By Catholic Online (NEWS CONSORTIUM)
June 4th, 2013
Catholic Online (www.catholic.org)

Social Security is more bankrupt than we think. According to the latest report from Social Security's Board of Trustees, the program faces $9.6 trillion in unfunded liabilities over the next 75 years.

LOS ANGELES, CA (Catholic Online) - Previous estimates had Social Security facing an $8.6 trillion shortfall over the next 75 years. Revised estimates from the board now say that the unfunded liabilities are up by at least another $1 trillion from last year.

This is the amount of money that has been promised to people but is not covered under any current plan. That means the government has no way of collecting the required $9.6 trillion it needs to continue paying Social Security benefits for the next 75 years.

In plain English, it means Social Security will be bankrupt sometime in the near future.

The amount of the unfunded liability per household comes out to approximately $83,000. Since most households earn much less than this, it will be virtually impossible for the government to generate the shortfall by taxation alone.

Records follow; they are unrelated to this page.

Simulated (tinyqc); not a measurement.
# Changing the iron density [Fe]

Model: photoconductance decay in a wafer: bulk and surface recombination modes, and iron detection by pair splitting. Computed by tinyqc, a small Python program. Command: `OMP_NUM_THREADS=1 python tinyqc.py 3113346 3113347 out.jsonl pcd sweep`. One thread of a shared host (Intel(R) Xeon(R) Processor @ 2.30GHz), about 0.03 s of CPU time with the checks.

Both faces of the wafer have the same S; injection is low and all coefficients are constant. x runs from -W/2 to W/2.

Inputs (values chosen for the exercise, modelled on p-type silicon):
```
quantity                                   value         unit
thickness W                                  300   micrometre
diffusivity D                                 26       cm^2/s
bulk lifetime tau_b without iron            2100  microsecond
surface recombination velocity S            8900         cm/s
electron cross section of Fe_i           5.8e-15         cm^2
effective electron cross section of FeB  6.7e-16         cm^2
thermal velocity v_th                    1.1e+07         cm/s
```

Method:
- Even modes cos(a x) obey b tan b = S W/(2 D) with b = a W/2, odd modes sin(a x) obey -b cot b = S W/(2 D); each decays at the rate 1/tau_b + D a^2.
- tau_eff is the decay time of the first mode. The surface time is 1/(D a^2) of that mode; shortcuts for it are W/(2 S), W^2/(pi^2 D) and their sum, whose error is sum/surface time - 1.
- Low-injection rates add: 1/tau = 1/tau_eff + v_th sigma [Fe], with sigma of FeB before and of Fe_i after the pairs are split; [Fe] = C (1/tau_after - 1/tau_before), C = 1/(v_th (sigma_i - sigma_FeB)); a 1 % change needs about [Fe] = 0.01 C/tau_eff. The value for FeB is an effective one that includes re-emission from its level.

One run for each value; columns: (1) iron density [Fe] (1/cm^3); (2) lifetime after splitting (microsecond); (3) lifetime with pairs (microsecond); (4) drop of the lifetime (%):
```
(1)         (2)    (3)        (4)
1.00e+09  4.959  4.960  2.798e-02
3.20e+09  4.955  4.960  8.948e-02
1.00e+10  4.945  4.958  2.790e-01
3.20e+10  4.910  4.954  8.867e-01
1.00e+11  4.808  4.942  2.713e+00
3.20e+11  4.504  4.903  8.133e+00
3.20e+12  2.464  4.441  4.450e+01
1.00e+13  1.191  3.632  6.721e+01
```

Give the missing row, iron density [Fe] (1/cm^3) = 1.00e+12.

This means that unless Social Security undergoes dramatic reform in the near future, or the nation experiences growth and prosperity beyond all imagining, Social Security will be bankrupt. Young people now entering the workforce who may be planning on Social Security to bolster their retirement should take warning.

Social Security was originally designed to provide benefits for the elderly, survivors, and those with disabilities. However, the retirement of baby boomers has placed a new strain on the program. In addition to this, the number of people receiving disability benefits has skyrocketed, particularly since 2008. When the disability program was first approved, there were approximately 60 workers to every individual receiving disability benefits. Now, there are only 13 workers to every individual receiving disability.

The report also warns that extending Social Security benefits beyond the next 75 years will also increase the amount of unfunded liabilities required to cover the cost of the program. The report estimates that funding Social Security for the next 75 years alone will require a 4 percent increase in payroll taxes, or will otherwise consume 1.4 percent of future GDP.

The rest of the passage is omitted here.